10.5 The Customer agrees that all campaign setup/design work rendered to The Customer will be removed upon cancellation as this is and remains the Intellectual Property of DSL Direct.

 

Breach

11.1 Without prejudice to our other rights under our Terms, if you breach our Terms, we may take the action we deem appropriate.

11.2 Any account that remains unpaid 30 (thirty) days after the date of invoice will be considered in breach of our Terms. If the Customer commits a breach, services may be suspended without notice. If the overdue account has not been settled within 60 days, the contract may be terminated at DSL Direct’s discretion and the Customer will be liable for the cancellation fee. Any information or files may be removed in DSL Direct’s sole discretion. We will not be liable for the loss of any content in this regard. Suspension of services or removal of any content will not relieve the Customer of its payment obligations.

11.3 If DSL Direct institutes legal action to recover any money due by a Customer, or for any other lawful purpose, the Customer in question will be liable for the legal costs of DSL Direct on the attorney and own client scale unless applicable legislation states otherwise.

 

General

12.1    These Terms constitute the entire agreement, read together with the quotation and Specific Terms.

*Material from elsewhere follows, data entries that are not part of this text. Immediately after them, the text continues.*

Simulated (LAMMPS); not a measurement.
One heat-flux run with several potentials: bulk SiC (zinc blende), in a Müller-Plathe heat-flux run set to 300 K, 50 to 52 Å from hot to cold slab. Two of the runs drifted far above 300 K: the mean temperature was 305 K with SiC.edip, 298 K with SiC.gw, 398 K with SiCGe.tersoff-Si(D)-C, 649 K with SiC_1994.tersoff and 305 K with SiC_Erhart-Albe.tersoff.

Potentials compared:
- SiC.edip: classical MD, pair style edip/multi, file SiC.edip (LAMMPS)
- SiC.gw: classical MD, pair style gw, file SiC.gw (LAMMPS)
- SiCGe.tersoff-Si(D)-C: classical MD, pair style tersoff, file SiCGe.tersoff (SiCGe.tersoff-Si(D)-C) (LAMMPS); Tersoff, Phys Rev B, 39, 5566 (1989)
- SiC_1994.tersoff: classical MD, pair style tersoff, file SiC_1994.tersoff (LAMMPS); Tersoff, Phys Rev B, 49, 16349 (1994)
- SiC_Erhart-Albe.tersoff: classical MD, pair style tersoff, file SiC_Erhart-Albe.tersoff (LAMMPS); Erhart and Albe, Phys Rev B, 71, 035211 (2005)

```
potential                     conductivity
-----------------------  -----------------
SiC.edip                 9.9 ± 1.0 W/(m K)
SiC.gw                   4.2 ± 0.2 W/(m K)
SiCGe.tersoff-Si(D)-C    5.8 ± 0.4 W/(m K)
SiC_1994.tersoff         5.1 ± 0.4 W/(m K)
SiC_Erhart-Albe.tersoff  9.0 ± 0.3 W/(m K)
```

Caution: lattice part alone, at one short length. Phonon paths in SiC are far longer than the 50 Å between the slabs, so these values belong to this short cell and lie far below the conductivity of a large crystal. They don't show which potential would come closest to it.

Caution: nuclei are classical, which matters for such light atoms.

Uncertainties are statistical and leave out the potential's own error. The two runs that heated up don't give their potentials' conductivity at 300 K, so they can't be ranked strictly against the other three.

12.2    Any claims, legal proceeding or litigation arising in connection with these Terms will be subject solely to the jurisdiction of the courts of the Republic of South Africa.

 

Notices

All notices and other communications required under these Terms will be in writing and will be addressed to the Parties at the following addresses:

 

DSL Direct

As detailed on our quotation and invoice

User

To the address you have provided to us.

 

 

WEBSITES

SPECIFIC TERMS OF SERVICE (“SPECIFIC TERMS”)

 

Specific Terms

These Specific Terms apply to Websites and are in addition to the General Terms of Service.

 

Monthly Packages

Monthly Packages are a grouping of website features. These features can be found in the quote detail. The monthly cost for the package is stated on the quote under “Monthly Package Cost” with the “Contract Period” indicated.

 

Payment Options

3.1  Lump Sum Payment Option:

3.1.1   DSL Direct requires payment of 50% of the quoted amount as an advance payment before a project will be scheduled. This will be invoiced on acceptance of the quote.

3.1.2   When the Customer receives the first submission from DSL Direct for review, payment of 40% of the invoiced amount must be made by the Customer to DSL Direct.

3.1.3   The remaining 10% is due once the project has been completed or loaded live or in terms of clause 4.4 of the General Terms of Service, whichever comes first.

3.2  Monthly Option (Contract):

3.2.1   The monthly option is a contract, for the period specified on the quote “Contracted Period (Months)”.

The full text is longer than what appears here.